Japanese and American diplomats are jointly warning North Korea not to launch a ballistic missile, amid growing speculation Pyongyang may be about to test fire one. South Korean news reports quote visiting North Korean officials as denying a test is planned. 

Japan's foreign minister and the U.S. ambassador in Tokyo held a 30-minute meeting late Saturday to discuss what actions their governments would likely take, if North Korea test fires a ballistic missile.

Japanese and South Korea media report that liquid fuel tanks have been observed at a North Korean site and booster rockets are on the launch pad.

For more than a week, Japanese and U.S. government officials have expressed increasing concern that the communist state is readying a launch of a Taepodong-2 long-range ballistic missile. Published reports in Tokyo and Seoul say a launch could come as early as Sunday.

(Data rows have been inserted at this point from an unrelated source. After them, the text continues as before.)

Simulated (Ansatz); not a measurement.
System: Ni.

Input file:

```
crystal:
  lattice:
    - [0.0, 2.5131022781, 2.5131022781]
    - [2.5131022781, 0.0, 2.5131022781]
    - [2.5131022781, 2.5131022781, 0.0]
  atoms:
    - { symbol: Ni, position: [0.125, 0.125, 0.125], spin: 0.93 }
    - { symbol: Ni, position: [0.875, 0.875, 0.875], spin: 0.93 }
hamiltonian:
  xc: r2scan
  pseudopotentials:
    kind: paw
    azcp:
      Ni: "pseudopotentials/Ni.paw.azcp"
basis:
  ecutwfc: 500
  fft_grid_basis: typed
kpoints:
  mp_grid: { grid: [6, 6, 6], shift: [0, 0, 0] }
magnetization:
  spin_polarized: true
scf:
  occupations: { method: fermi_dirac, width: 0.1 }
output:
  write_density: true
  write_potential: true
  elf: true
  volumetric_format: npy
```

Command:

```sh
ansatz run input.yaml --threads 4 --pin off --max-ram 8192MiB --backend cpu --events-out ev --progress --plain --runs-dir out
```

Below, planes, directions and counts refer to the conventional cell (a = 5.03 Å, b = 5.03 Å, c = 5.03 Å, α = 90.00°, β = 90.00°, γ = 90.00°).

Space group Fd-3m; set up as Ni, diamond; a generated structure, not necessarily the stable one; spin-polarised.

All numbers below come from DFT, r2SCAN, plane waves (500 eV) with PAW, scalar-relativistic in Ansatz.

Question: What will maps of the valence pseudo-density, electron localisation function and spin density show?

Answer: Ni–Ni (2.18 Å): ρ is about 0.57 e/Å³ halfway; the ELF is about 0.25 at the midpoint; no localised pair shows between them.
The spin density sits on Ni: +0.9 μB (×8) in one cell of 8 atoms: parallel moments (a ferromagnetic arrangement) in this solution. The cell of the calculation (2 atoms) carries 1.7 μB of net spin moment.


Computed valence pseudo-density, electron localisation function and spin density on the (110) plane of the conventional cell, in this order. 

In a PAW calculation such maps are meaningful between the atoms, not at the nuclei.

U.S. Ambassador Thomas Schieffer, following his Saturday night meeting with Japan's foreign minister, told reporters there are indeed indications Pyongyang is preparing to launch an intercontinental ballistic missile.

"We hope that the North Koreans will not take this provocative action," he said.  "It will only isolate the North Koreans further from the rest of the internationalcommunity."

The ambassador added that, if North Korea does launch the missile, all options are on the table a reference to the possibility of sanctions being imposed on Pyongyang.

North Korea has previously said it would consider any sanctions imposed by Japan tantamount to a declaration of war.

Japanese Foreign Minister Taro Aso said both Washington and Tokyo are urgently trying to convey to Pyongyang that it must back away from a launch. 

Aso says Tokyo is relaying its concerns through Chinese diplomats, while the United States is using the "New York channel," a reference to communication with North Korea's diplomats at the United Nations. Neither Japan nor the United States has diplomatic relations with North Korea.

If North Korea launches a missile, that would end a seven-year moratorium on long-range testing that North Korea imposed on itself.

Analysts say North Korea, in an effort to dispel international condemnation, may claim that the launch of the three-stage rocket is to deploy a satellite. It made a similar statement after its 1998 missile test, but U.S. intelligence agencies and other space watchers say no such satellite made it into orbit.